Sunday, March 25, 2012

Education Policy Links, 3-25-12

Education Week examines the growing focus on the role of poverty in education.  As does the NY Times.

Here's an excellent, information-dense piece on the influence of income on education and the influence of education on future earnings.

Teach For America founder Wendy Kopp pens "In Defense of Optimism" and education historian and NYU professor Diance Ravitch, "In Defense of Facing Reality" -- they argue mainly over whether programs like TFA can overcome the obstacles faced by children living in poverty.

A new study finds that "preschool attendance may help to reduce achievement gaps"

Here's an interview with prominent education writer Lisa Delpit on "educating other people's children"

David Brooks, long an advocate of "no excuses" charter schools that eschew teachers' unions, writes about the good things happening at a local school that emphasizes relationships and uses teams of 4 teachers to work with 60 kids per classroom.

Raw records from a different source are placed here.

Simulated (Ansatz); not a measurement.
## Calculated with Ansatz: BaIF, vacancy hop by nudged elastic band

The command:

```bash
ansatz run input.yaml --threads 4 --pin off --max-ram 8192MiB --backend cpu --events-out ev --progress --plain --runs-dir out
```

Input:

The New American Academy has two big advantages as a reform model. First, instead of running against the education establishment, it grows out of it and is being embraced by the teachers’ unions and the education schools. If it works, it can spread faster.
Second, it does a tremendous job of nurturing relationships. Since people learn from people they love, education is fundamentally about the relationship between a teacher and student. By insisting on constant informal contact and by preserving that contact year after year, The New American Academy has the potential to create richer, mentorlike or even familylike relationships for students who are not rich in those things.
A new study finds that college freshman are not learning how to critically analyze the sources they cite.  Students "don't know how to do anything but grab a few sentences and go," writes one of the study's authors.

Education reporter Alexander Russo writes that those who argue for charters and merit pay and those who argue for social reform and fixing poverty are becoming more polarized.

There's no one I can think of who's acceptable to both sides.  And the absence of a unifying figure -- and some sort of a joint rallying cry -- is a problem that most of those currently engaged in battle don't seem to appreciate. This is in large part because both sides of the fight seem to think that they're winning.
Leonie Haimson, executive director of the nonprofit Class Size Matters argues that -- you guessed it -- class size matters.

A new survey of teachers finds job satisfaction plummeting.

New accountability measures for Head Start programs are, according to Sara Mead, making it obvious that there's a lack of quality providers.